I have been enjoying dusting off some of my favorite books and movies to assist in the Christmas mood around here. Although tonight I took time off of Christmas as my son stopped by for dinner and brought his copy of The Social Network (good movie but not G-rated, if you get my drift). Both my kids remarked how interesting it is that this guy changed the world when Facebook was invented.
Anyway... I digress from the actual reason for writing... Christmas. I've watched a few shows on TV including last night's classic Rudolf the Rednosed Reindeer. It's corny but I still love the whole "misfit as hero" plot and listening to Burl Ives as narrator. For us baby boomers, it brings back lots of nostalgic memories.
Yesterday I watched my An Avonlea Christmas DVD after the dinner dishes were finished. I love this movie but Stephanie didn't care for it as much when she watched it. One of the subplots is that Felix is MIA in WWI and it follows Janet as she becomes angry and bitter over the war. But she doesn't stay that way and there are happy endings all around. The TV series was one of my favorites, especially as the years went by and the children grew a little older.
Tomorrow I plan to watch Christmas Eve on Sesame Street (the original from the 1970s) which I love. Yes, I own the DVD and I have no little children around... and your point is??? I miss the 70s, a great decade. ;)
I've also watched Muppet Christmas Carol recently on TV. I taught Dicken's A Christmas Carol our last year in a homeschool co-op and had the teenagers watch the movie. They loved it. No one does a better Mrs. Cratchett than Miss Piggy.
I pulled a few books off the shelf, dusted them off, and now have them stacked to enjoy from Thanksgiving through New Years (and perhaps beyond). They are...
Come, Thou Long-Expected Jesus edited by Nancy Guthrie - This is an advent devotional that I used last year and gladly pulled out again. I can't remember who recommended it but it's wonderful. Nancy Guthrie explains that she wrote the kind of advent book she wanted to read with chapters by Puritans, Augustine, Francis Schaeffer, John Piper, all the way through to the final chapter by Joni Erickson Tada. Love this one, highly recommend it.

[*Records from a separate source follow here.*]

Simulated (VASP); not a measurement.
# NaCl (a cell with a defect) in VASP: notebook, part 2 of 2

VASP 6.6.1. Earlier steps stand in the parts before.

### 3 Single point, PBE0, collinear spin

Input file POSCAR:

Winter Song Christmas Readings by Madeleine L'Engle & Luci Shaw - This book is similar to a devotional in that it contains poetry and prose by two favorite authors and takes one through the end of autumn through Advent. If you like L'Engle and Shaw, you'll love this book. I'm not really using it as an advent devotional so much as enjoying the writings for the Season.
No Holly for Miss Quinn by Miss Read - Just the loveliest Christmas story about a young English woman who never married who is called upon to help her brother and his family out at Christmas. Miss Read has two or three other Christmas books which I have read in the past but don't own (but I should look for at the library). I have re-read this one at Christmas the past few years. I've read some other Miss Read books and hope to read more in the future.
Shepherds Abiding by Jan Karon - I think this is my favorite Mitford book. I've also re-read it each Christmas since it was published. Even though it is part of the series, it can also be enjoyed as a stand alone novel. Father Tim purchases an old and battered nativity set (LARGE set) and works to restore it as a gift to his wife. There are the usual subplots of Mitford characters which add warmth and depth.
A Cup of Christmas Tea by Tom Hegg - It takes just a few minutes to read this little story about a man who visits his elderly great aunt and rediscovers the Christmas of his childhood. A lovely little classic!
A Christmas Carol by Charles Dickens - What can I say, one of the best books ever written. When I taught the book to my class, I had it read aloud as it should be. I loved how even the teenage guys became enthralled with the characters. One of them told me it sparked his interest to read other Dickens' novels.
Did you know in the Christmas song "The Most Wonderful Time of the Year", when they talked about "scary ghost stories" they were talking about this book? For years I wondered what ghost stories had to do with Christmas and when I found that out, it answered a lot of questions. :)
The Dean's Watch by Elizabeth Goudge - I'm hoping to get to this book in December, otherwise it is on my January list to re-read. While not technically a Christmas book, it takes place around Christmas and I felt like I was in an English village in December. It's a story of Redemption, which is what Christmas is all about.
By the way, A City of Bells also have lovely Christmas scenes in it. I just read it again last month and I still smile as I think of it again.
I used to re-read a few Edith Schaeffer books in December... especially The Tapestry and her two books of letters (With Love, Edith and Dear Family). While I no longer read them around Christmas, I do re-read these autobiographical books and a few other nonfiction books each year as I have time. She was the most influential author in my life as a young wife and mother and has remained so through the years.
I also have a stack of Victoria Christmas books and a few other Christmas decorating books to peruse (most purchased at library sales). I also love to read the Christmas issues of favorite magazines.
I only own a couple specifically Christmas cookbooks but both are favorites...
My newest such book is Holiday Fare: Favorite Williamsburg Recipes by John Gonzales (the chef Stephanie and I took the cooking class from in Williamsburg). I wrote about it recently but it does have many, many good recipes in it which I would serve all year. The pictures of Colonial Williamsburg at Christmas makes me want to visit again.
The book I've had for years now and LOVE is called Christmas Thyme at Oak Hill Farm by Marge Clark (a long ago gift from my sister-friend, BeBe). It is a fabulous book, especially for those of us who love herbs and all things tea time. It contains lots of wonderful recipes and beautiful pictures, a book I highly recommend. It is one of my all time favorite recipe books.
Marge unexpectedly left us a few years ago in a car accident but I always felt I knew her through this book and her cookbook The Best of Thymes, which I go back to all the time for recipes using favorite herbs. Both are written with her chatty prose in addition to recipes.
Hmmm... no wonder that stack of books looks like it is going to fall over soon.